InstaDevOps

Posted on Nov 23 • Originally published at instadevops.com

Logging at Scale: ELK Stack vs Loki vs CloudWatch

#logging #elk #loki #observability

Introduction

At small scale, logging is simple—tail a file, search with grep, done. But as your infrastructure grows to dozens of services across multiple servers, this approach breaks down. Finding a specific error across 100 containers, correlating events across services, or analyzing patterns in millions of log lines becomes impossible without the right tooling.
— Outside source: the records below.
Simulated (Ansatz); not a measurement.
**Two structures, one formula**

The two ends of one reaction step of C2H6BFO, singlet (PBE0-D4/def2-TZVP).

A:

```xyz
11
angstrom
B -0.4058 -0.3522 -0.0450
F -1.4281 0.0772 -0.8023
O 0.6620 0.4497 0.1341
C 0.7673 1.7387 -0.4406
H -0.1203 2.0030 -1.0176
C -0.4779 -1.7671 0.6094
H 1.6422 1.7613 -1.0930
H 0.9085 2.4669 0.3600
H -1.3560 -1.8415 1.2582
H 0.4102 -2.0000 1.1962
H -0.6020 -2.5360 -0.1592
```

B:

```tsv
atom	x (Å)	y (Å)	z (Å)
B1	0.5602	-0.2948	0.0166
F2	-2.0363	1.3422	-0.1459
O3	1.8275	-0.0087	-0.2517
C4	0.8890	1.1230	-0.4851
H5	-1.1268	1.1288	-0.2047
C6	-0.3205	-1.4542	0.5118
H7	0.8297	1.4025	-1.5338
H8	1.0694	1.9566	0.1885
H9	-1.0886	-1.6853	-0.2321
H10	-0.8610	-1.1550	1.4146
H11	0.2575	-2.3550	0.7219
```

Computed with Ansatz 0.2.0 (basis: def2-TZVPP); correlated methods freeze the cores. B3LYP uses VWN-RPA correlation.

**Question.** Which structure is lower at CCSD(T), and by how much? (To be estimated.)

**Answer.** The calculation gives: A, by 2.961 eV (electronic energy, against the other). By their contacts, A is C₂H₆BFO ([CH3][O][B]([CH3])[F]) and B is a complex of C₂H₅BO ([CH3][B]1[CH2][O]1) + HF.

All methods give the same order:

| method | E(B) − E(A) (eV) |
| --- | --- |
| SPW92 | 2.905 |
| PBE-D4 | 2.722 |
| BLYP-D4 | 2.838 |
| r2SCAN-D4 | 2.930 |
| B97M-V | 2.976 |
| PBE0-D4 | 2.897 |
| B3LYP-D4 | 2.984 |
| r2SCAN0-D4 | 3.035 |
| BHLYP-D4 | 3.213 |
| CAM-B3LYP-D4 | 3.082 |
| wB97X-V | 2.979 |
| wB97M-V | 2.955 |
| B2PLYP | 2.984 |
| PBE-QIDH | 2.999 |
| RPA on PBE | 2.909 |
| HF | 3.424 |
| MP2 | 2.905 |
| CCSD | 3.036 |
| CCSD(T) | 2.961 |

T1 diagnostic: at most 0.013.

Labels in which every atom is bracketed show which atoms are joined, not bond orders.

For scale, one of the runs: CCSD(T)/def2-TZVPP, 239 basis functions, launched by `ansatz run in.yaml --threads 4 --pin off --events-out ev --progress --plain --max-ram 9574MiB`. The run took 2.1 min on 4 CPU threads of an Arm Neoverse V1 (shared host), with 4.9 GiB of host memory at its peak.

Modern logging solutions promise to solve these problems, but choosing the wrong one can be costly. The ELK Stack offers powerful search and analytics but requires significant operational overhead. Loki promises simplicity and cost savings but with feature tradeoffs. CloudWatch provides seamless AWS integration but can become expensive at scale.

In this comprehensive guide, we'll explore these three leading logging solutions, helping you choose the right one for your needs.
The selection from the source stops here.